CFTC Proposes Amendments to Whistleblower Awards Process and Anti-Retaliation Authority

September 02, 2016

The amendments would make the CFTC’s whistleblower awards process more uniform with the SEC’s program and would enable the CFTC to bring enforcement actions against employers that retaliate against whistleblowers.

On August 30, the Commodity Futures Trading Commission (CFTC or Commission) requested comments on proposed amendments to its whistleblower awards process and anti-retaliation enforcement authority. The proposed amendments are intended to enhance the transparency of the award evaluation and review process and to clarify CFTC staff authority to administer the whistleblower program. The proposed amendments also reinterpret the CFTC’s authority to take enforcement action where whistleblowers are retaliated against.


The CFTC first established its whistleblower program in 2011. Under the program, whistleblowers who voluntarily provide the CFTC with original information about a violation of the Commodity Exchange Act[1] (CEA or the Act) will receive a monetary award if the information provided leads to the successful enforcement of a CFTC action and results in monetary sanctions of more than $1 million (Covered Action), or the successful enforcement of a related action. Awards range between 10% and 30% of the monetary sanctions collected in a Covered Action or related action, and are determined by, among other things, the significance of the information provided and the degree of the whistleblower’s assistance.

Although the CFTC established the whistleblower program five years ago, only about 40 awards have been sought by claimants since the program’s inception (fewer than five awards have been granted). Until now, the CFTC has not considered its enforcement authority as covering retaliation against whistleblowers. The proposed changes mark a renewed emphasis on the CFTC’s whistleblower program and suggest that the whistleblower program will play a more prominent role in the CFTC’s future enforcement efforts. Notably, the CFTC intends to assign responsibility over the whistleblower program to the Director of the Division of Enforcement.

Proposed Amendments to Whistleblower Awards Process

The proposed amendments to the CFTC’s whistleblower awards process are based on the CFTC’s experience over the last five years, as well as the experience of the US Securities and Exchange Commission (SEC), in administering their whistleblower programs. Among other things, the proposed changes will make it easier for whistleblowers to seek awards and provide them more opportunity to participate in the awards process. One proposed change would extend the amount of time a claimant has to file the requisite Form TCR (Tip, Complaint, or Referral) from 120 days to 180 days in order to seek an award. Other changes (many of which are modeled after the SEC’s whistleblower program) would do the following:

  • Replace the Whistleblower Awards Determination Panel with a review process handled by Claims Review Staff and the Whistleblower Office, Division of Enforcement.
  • Assign primary responsibility over handling facially ineligible claims to the Whistleblower Office to reduce the administrative burden on the CFTC.
  • Allow the Whistleblower Office to require additional information, explanation, or assistance from a claimant.
  • Require a Preliminary Determination on claims and allow claimants to request the materials on which determinations are based and/or submit objections.
  • Outline the process and timing of a claimant’s challenge to a Preliminary Determination denying an award or the amount of the award.
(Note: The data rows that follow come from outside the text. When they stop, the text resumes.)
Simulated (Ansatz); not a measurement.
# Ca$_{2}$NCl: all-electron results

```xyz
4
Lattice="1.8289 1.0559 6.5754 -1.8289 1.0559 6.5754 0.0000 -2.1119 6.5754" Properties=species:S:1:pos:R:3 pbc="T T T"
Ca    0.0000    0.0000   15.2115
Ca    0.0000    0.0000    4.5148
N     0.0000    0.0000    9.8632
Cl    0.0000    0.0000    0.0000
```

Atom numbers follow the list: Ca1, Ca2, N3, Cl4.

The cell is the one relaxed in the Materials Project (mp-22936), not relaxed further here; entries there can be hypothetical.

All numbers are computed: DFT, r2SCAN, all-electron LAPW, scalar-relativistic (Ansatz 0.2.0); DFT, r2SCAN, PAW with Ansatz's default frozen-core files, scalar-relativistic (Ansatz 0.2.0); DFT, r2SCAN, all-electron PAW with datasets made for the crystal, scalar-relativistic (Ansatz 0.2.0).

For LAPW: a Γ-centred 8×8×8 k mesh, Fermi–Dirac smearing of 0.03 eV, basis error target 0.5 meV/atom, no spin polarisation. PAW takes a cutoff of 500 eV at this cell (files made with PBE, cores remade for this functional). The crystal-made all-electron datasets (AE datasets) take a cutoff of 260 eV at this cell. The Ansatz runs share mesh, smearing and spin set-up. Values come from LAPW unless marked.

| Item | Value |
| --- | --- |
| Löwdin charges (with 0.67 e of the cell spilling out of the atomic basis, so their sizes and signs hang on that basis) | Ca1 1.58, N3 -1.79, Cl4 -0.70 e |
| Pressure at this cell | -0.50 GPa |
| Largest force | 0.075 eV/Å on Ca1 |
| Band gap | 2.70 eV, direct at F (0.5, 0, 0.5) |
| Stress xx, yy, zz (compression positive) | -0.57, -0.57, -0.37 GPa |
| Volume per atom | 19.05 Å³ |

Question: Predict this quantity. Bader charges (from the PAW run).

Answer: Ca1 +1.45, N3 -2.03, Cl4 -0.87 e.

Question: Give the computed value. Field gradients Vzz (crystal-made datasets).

The proposed amendments also would allow a claimant who is eligible to receive an award in a covered judicial or administrative action to receive an additional award based on the monetary sanctions collected in a related action. The CFTC considers a “related action” to be a judicial or administrative proceeding brought by certain entities (e.g., US Department of Justice, a registered entity, or futures organization) that is based on the same information the whistleblower voluntarily provided that led to the original successful enforcement. Notwithstanding this, the amendments would preclude a claimant from “double dipping” by receiving an award for a related action if the claimant already received an award from the SEC for the “same action.” The proposed rules do not define or otherwise specify what constitutes a “same action.”

Whistleblower Protection and Anti-Retaliation Enforcement Authority

The CFTC also proposes to set aside its 2011 interpretation of whether it possesses the authority to take enforcement actions against employers that retaliate against whistleblowers in violation of the CEA. Citing to the private right of action for whistleblowers to bring retaliation claims under Section 23(h)(1) of the Act, the Commission previously held that it lacked the statutory authority to conclude that an entity found to have retaliated against a whistleblower in violation of the Act could be subject to a separate enforcement action by the CFTC. The SEC reached the opposite conclusion with respect to its enforcement authority, and the CFTC seeks to remedy this inconsistency.

As explained by the CFTC, while Section 23(h)(1) allows whistleblowers to bring retaliation claims before federal district courts, nothing in that section precludes the Commission from bringing related enforcement actions where retaliation is found to occur. Notwithstanding this, the Commission stops short of explaining how it will exercise its authority where retaliation occurs, including whether it will rely on the findings made by district courts or will make its own retaliation findings, including in situations where there is no private claim filed in federal district court.

Possible Impact of Proposed Amendments

The CFTC’s proposed amendments to the whistleblower program indicate that the CFTC will be devoting more resources and attention to its whistleblower awards process and the protection of whistleblowers. This increased focus could have the effect of increasing the number of awards claims and/or retaliation claims brought by covered employees. Regardless, it will require employers subject to the CEA to ensure that their compliance programs and related policies are up to date and consistent with the CFTC’s new regulations, any revised guidance, and industry best practices, including with respect to detecting and preventing retaliation.

Comments on the CFTC’s proposed amendments must be filed by September 29, 2016.


If you have any questions or would like more information on the issues discussed in this LawFlash, please contact any of the following Morgan Lewis lawyers:

Washington, DC
Lewis M. Csedrik
Levi McAllister
Pamela C. Tsang

[1] 7 U.S.C. § 26.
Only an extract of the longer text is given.